His lawyer has sent her papers to sign saying she will not challenge the will. We don't know who is listed on the trust. Can she challenge the will and is she entitled to 1/2 of everything?
A: It really depends on how the will is drafted. The law in Ohio is that “a testator cannot, by any words of exclusion used in his will, disinherit one of his lawful heirs, in respect to property not disposed of by his will.” Crane v. Exrs. of Doty, 1 Ohio St. 279 (1853), syllabus. “[T]he heir at law can be disinherited only by a devise of the property to another.” Mathews v. Krisher, 59 Ohio St. 562, 574, 53 N.E. 52 (1899).
In English, this means that if the property was specifically provided to another, such as the trust, then the daughter is disinherited. If this was a pour-over will, i.e. one that puts all of his assets in trust, then she is likely disinherited.
This assumes that the will was executed correctly. If it was not, then the bequests are invalid, and the property passes from ordinary descent and distribution, and she would be entitled to take under the estate.
If she is a beneficiary under the trust, then she is entitled to a copy of the trust. I would ask to see the trust document before signing over a right to challenge the will.
A: There are very strict time restrictions if you wish to contest a Will. Its best to seek a legal consultation immediately.
Per Ohio Revised Code:
2107.76 Will contest action - time limits.

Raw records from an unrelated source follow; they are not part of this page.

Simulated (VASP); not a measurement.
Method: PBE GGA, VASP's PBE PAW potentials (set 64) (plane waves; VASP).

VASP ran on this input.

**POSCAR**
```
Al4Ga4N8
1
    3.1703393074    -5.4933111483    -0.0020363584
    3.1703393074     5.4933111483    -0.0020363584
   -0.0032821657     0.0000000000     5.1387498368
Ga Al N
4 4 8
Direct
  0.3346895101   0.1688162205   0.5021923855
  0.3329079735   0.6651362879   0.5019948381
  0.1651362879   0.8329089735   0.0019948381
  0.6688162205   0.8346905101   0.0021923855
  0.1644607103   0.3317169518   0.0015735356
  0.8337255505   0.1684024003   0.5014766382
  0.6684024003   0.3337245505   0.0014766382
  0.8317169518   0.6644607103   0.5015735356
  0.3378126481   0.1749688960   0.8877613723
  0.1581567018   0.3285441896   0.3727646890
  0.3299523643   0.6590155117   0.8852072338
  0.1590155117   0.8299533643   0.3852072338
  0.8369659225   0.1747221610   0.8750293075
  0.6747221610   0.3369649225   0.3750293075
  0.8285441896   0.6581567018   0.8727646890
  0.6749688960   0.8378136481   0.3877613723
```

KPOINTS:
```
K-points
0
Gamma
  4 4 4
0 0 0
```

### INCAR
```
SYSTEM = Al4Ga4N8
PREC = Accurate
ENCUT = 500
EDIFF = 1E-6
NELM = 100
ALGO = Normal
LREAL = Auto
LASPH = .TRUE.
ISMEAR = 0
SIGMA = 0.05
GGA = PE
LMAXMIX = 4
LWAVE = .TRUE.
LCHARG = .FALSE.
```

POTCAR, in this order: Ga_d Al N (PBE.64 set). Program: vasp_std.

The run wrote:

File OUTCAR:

No person who has received or waived the right to receive the notice of the admission of a will to probate required by section 2107.19 of the Revised Code may commence an action permitted by section 2107.71 of the Revised Code to contest the validity of the will more than three months after the filing of the certificate described in division (A)(3) of section 2107.19 of the Revised Code. No other person may commence an action permitted by section 2107.71 of the Revised Code to contest the validity of the will more than three months after the initial filing of a certificate described in division (A)(3) of section 2107.19 of the Revised Code. A person under any legal disability nevertheless may commence an action permitted by section 2107.71 of the Revised Code to contest the validity of the will within three months after the disability is removed, but the rights saved shall not affect the rights of a purchaser, lessee, or encumbrancer for value in good faith and shall not impose any liability upon a fiduciary who has acted in good faith, or upon a person delivering or transferring property to any other person under authority of a will, whether or not the purchaser, lessee, encumbrancer, fiduciary, or other person had actual or constructive notice of the legal disability.